Although work is constantly being done in Serbia to harmonise the legislative framework with that of Europe, it is necessary for more uniform practice among the Serbian courts, but also greater efficiency of the judiciary and regulatory bodies that would follow these changes
The previous period has seen legislative progress observed in various areas that are covered by the White Book. First and foremost, the new Law on Consumer Protection has been adopted and has created a significant shift from the perspective of resolving consumer disputes. The new legal solutions introduced a mechanism for out-of-court settlements of consumer disputes that functions adequately in practice, in contrast to previous solutions.
It nonetheless appears as though the greatest progress in the Serbian legislative framework has been achieved in the domain of energy, with the adopting of a set of regulations governing the use of renewable energy sources. The most important and umbrella regulation in this area is the Law on the Use of Renewable Energy Sources. This is the first law that exclusively addresses renewable energy sources and that has established a new incentive system for projects that use renewable sources. The incentive system encompasses a premium on the price of electricity that will be paid to companies that prove victorious in the auctions. It is necessary to bear in mind that actual auctions have yet to be carried out because the relevant statute (to regulate balanced liability) has yet to be adopted. Whatever the case, this Law, and the regulations adopted on the basis of it, represent great success for Serbia in the domain of renewable energy sources and the green agenda.
The Law on the Use of Renewable Energy Sources, and the regulations adopted on the basis of it, represent great success for Serbia in the domain of renewable energy sources and the green agenda
The adoption of the new Law on the Protection of Trade Secrets also represents a notable advance – this new Law more precisely determines various issues, deals more with protecting trade secrets from the aspect of protecting intellectual property, and represents even greater harmonisation with EU regulations. The new Law on the Capital Market has also been adopted and also provides for the more detailed regulating of various topics, which represents further harmonisation with EU regulations and should serve to accelerate the development of the capital market in Serbia. It will only begin to be applied in 2023, thus more time is required to determine this Law’s true effect.

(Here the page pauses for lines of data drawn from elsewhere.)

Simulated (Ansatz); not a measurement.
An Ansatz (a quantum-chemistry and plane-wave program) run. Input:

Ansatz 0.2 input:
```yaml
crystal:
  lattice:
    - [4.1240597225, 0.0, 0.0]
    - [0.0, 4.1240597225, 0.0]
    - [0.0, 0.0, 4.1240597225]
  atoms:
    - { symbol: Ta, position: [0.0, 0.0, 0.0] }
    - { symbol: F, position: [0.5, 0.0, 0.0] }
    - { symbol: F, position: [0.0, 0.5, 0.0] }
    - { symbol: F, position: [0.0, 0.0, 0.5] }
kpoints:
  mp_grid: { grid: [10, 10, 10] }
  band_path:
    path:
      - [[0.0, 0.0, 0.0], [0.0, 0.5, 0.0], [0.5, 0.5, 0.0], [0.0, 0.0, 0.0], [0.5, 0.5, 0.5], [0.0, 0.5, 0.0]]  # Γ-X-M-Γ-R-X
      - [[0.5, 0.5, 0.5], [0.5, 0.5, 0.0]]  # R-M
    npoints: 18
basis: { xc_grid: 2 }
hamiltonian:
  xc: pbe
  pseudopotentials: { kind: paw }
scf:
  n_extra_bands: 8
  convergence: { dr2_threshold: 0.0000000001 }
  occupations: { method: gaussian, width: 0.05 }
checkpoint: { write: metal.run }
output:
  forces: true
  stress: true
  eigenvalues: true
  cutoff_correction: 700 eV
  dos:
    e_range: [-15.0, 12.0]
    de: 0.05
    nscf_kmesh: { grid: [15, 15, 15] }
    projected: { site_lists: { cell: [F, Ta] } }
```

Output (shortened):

With regard to the aforementioned harmonisation with EU regulations, it is generally necessary to stress that laws are being constantly passed and amended in Serbia in order for the domestic regulatory framework to be harmonised with the EU regulatory framework and in order to achieve the market economy standards that exist in the EU. However, it is my consideration that there is plenty of room for progress and advancement when it comes to the implementation of (new) legal provisions or the achieving of EU standards, which the FIC Legal Committee will continue to work on. It is primarily necessary for more uniform practice among the Serbian courts, but also greater efficiency of the judiciary and regulatory bodies (in which there should be no neglecting of the work required to improve the relevant bodies, considering the large number of new and specific areas of importance to the business environment). Similarly, more practical options for implementing various legal solutions should be enabled (as would be the case with the introduction of “foreign” electronic signatures that would ease business operations in Serbia significantly). Finally, it is also necessary to adopt new laws in certain areas, as is the case with the protection of competition, for example, or to work on improving existing regulations, as is the case with the Law on Personal Data Protection.